Monday, October 13, 2014

Continual Surprise (Reflections on Deschooling)

 My daughter and husband are out in the forest, going on a "hike" which these days means talking with her about all the cool sticks and rocks and leaves she finds for about a half mile. I just received a text that she was pretending to be Beaver Boy (from Peep and the Big Wide World) and chop down all the trees, saying "nyah nyah nyah nyah," which she finds hilarious. This warms my heart for multiple reasons, number one because I'm continually enchanted by her ability to create imaginary worlds and act in them. Number two because she attaches herself to a particular character type in many of her shows: goofy masculine sidekicks (Beaver Boy, T-bone in Clifford, Tiger in Kipper), something that I find intriguing and I wonder where it will lead. But of course, this is the opposite of the kind of zen, tree-sitting, nature appreciation that I envision for myself and for her. I've been seeking out nature-education activities, but in these moments I have to wonder how much those are for me, not for her. And whether, if they are mostly for me, they are worth driving significant distances to reach. She loves being outside in nature, and I think that's a near-universal truth for children, but I wonder if it would really help her blossom to be instructed about nature. As she gets more into her twos, and gets goofier and goofier, delighting in entertaining us and making all sorts of faces and accents and sounds, I wonder if clown-school might be more her style. Not that, of course, she needs school at all, but I am beginning to feel the pressure, and the usefulness, of having some regularly-scheduled activity with the same large-ish group of kids so that she can negotiate different relationships and find good friends.

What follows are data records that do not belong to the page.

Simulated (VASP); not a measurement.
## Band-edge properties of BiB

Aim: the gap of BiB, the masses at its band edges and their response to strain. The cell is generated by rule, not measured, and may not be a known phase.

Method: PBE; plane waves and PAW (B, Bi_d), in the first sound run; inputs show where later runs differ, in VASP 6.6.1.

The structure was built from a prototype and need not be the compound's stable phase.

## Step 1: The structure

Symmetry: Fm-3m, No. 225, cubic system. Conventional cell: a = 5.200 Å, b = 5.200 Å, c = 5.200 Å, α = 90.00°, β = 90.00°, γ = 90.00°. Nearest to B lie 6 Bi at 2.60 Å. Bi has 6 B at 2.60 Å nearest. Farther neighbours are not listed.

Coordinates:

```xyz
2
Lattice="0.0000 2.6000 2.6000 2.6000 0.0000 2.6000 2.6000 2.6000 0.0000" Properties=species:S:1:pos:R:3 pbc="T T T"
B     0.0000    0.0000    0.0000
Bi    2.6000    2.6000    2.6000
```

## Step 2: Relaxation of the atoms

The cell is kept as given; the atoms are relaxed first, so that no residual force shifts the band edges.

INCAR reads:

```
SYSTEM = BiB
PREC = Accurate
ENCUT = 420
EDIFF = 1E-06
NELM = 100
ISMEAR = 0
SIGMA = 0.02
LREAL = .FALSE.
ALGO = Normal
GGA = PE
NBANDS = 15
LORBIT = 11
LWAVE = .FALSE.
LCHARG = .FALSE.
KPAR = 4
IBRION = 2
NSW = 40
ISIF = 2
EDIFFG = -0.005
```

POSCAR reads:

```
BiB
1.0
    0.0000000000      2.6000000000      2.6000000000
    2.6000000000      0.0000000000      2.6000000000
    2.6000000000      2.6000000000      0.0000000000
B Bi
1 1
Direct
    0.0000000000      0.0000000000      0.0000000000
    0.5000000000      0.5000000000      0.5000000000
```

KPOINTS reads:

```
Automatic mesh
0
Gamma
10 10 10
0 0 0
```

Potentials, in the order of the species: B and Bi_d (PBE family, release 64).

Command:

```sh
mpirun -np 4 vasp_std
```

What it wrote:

Trusting my daughter, and what kinds of learning she finds fun, often takes me somewhere very different then I've planned. We went to the library last week and I was determined to find some good Halloween book to introduce the concept of Halloween, so she could enjoy dressing up when the time comes. I picked out two Halloween books; she let me read one of them one time, and refused them entirely after that. Instead, she fell in love with Happy Valentine's Day, Mouse! and Chick and Chickie Play All Day. Being a logical adult, with the first I just shook my head, thinking, "It's the wrong time." But she loves mouse. Not only that, but if I'm so worried about her longterm process of making good friends, what better model could there be? Mouse makes valentines that reflect his friends' unique qualities, and in the end they all bring him cookies.

The second book I'm more ambivalent about, but it continues to exemplify this process of trusting her to learn. In the second half of Chick and Chickie, they emotionally torment a letter A, getting it to say all manner of "Ah" sounds. Like several children's tv shows (such as Peg and Cat, where they count 100 chickens on a farm by tossing them into too-small cages, launching them in rockets, and basically objectifying them in any way possible), this book walks a thin line between humanizing and objectifying, using the facial expressions and legs and arms drawn on the letter A to make learning interesting while using fear, intimidation, and bribery to get the letter A to do what it is supposed to do, make "Ah" sounds. But she loves that book, and so far our discussion of objectification involves me asking, "does the letter A look scared?" Still, what she loves more about the book is the beginning, when Chick and Chickie each make masks that are so frightening they scare each other. Then they take the masks off and laugh, and my daughter laughs and laughs. And when she does, I realize she is learning about dressing up for Halloween, more than any pedantic book explaining Halloween could ever teach her. Because of course she'll need to know not only what her own costume does, but also what all those monster masks on the street mean too.

So as I fret about her social skills, exposure to the outdoors, and understanding of holidays everyone will expect her to participate in, my daughter finds the materials and the play and the learning and the knowledge that she needs. And I write about it, because as a parent exploring unschooling, I'm looking back to watch how I step along and sometimes step over this line between providing a rich environment and instructing.